I’ve collected 5 actual management contracts from management firms who are members of the AZ Assn of Community Managers, AACM. All are for HOAs in the Phoenix Metro area. As one management agent told me a long time ago, “What are you doing George? We got a good thing going here!”
In general, here’s what they have in common
Monthly fees:
$2,000 – $4,000 per month — ($12, 000 – $48,000 plus all those transaction fees summarized below).
Per transaction fees:
numerous and detailed, above the basic monthly fee.
Agency relationship:
4 out of the 5 explicitly acknowledge an agency relationship with the HOA – fiduciary, loyalty, best interests. One contract specified that it was an independent contractor, but this does not remove the agency relationship.
“acting under orders”:
All contracts are full of wording that the agent acts under the supervision and direction of the HOA board and its policies. This serves to negate any “independency” and place the liability on the HOA board. The board can be held responsible for the misdeeds of its agent under respondeat superior. (Never heard of it, did you? That’s because CAI wants it a secret.)
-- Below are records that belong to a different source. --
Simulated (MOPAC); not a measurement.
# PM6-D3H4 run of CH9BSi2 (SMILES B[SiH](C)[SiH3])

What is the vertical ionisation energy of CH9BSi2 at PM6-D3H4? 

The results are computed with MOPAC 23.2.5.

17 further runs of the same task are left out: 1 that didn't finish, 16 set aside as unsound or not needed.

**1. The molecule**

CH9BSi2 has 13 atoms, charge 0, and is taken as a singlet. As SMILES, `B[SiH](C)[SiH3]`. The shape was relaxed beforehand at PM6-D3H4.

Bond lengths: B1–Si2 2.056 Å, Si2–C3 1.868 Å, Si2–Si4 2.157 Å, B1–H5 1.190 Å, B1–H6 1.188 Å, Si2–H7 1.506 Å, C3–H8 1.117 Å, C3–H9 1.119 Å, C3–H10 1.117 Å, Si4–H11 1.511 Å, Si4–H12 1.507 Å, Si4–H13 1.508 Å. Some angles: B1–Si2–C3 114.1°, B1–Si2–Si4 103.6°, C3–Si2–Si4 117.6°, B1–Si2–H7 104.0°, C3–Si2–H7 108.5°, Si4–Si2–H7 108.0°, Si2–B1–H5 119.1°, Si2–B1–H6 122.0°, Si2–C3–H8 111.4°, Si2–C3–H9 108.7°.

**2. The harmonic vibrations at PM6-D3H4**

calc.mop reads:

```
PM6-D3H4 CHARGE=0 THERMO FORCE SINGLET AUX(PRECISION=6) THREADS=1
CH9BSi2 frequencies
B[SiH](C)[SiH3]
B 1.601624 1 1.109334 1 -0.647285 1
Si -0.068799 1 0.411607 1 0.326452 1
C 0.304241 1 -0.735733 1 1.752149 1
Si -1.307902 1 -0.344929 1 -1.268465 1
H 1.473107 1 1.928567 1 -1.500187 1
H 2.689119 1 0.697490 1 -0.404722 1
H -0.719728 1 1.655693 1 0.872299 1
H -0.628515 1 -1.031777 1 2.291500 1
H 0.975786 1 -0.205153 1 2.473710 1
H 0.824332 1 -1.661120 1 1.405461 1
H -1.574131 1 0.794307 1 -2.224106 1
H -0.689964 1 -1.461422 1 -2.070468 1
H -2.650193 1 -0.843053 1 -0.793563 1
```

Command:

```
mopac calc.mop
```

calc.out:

what does the monthly fee cover?
I couldn’t figure this out after looking at all those transaction fees that are extra. I concluded that it must cover such items as
- waiting for the phone to ring,
- responding sometime to homeowners, touring the grounds on an inspection tour (except nighttime inspections which are extra),
- seeking violators and or physical damage,
- and dealing with the clerical duties pertaining to meetings and attending a few of them.
Transaction fees:
- Paper, envelopes, stamps, check, faxes, etc charges;
- letters including dunning letters, billing reports;
- transfer fees, disclosure fees, computer and bookkeeping fees;
- education, newsletters, website;
- senior staff, computer staff, agent staff.
POINTS TO REMEMBER
Your management firm has a legal, binding contract with your HOA, in which it admits that it is an agent of the HOA and to acting under the “orders” of the board. An agency relationship is a fiducciary relaionship with the HOA. The contract, corporation law, and the CC&Rs require to board to oversee the acts and actions of the management firm, and to take action when there’s wrong-doing by the management firm. The HOA can be sued under respondeat superior for any wrongful acts by the management firm.
The principal may authorize the agent to perform a variety of tasks or may restrict the agent to specific functions, but regardless of the amount, or scope, of authority given to the agent, the agent represents the principal and is subject to the principal’s control. More important, the principal is liable for the consequences of acts that the agent has been directed to perform.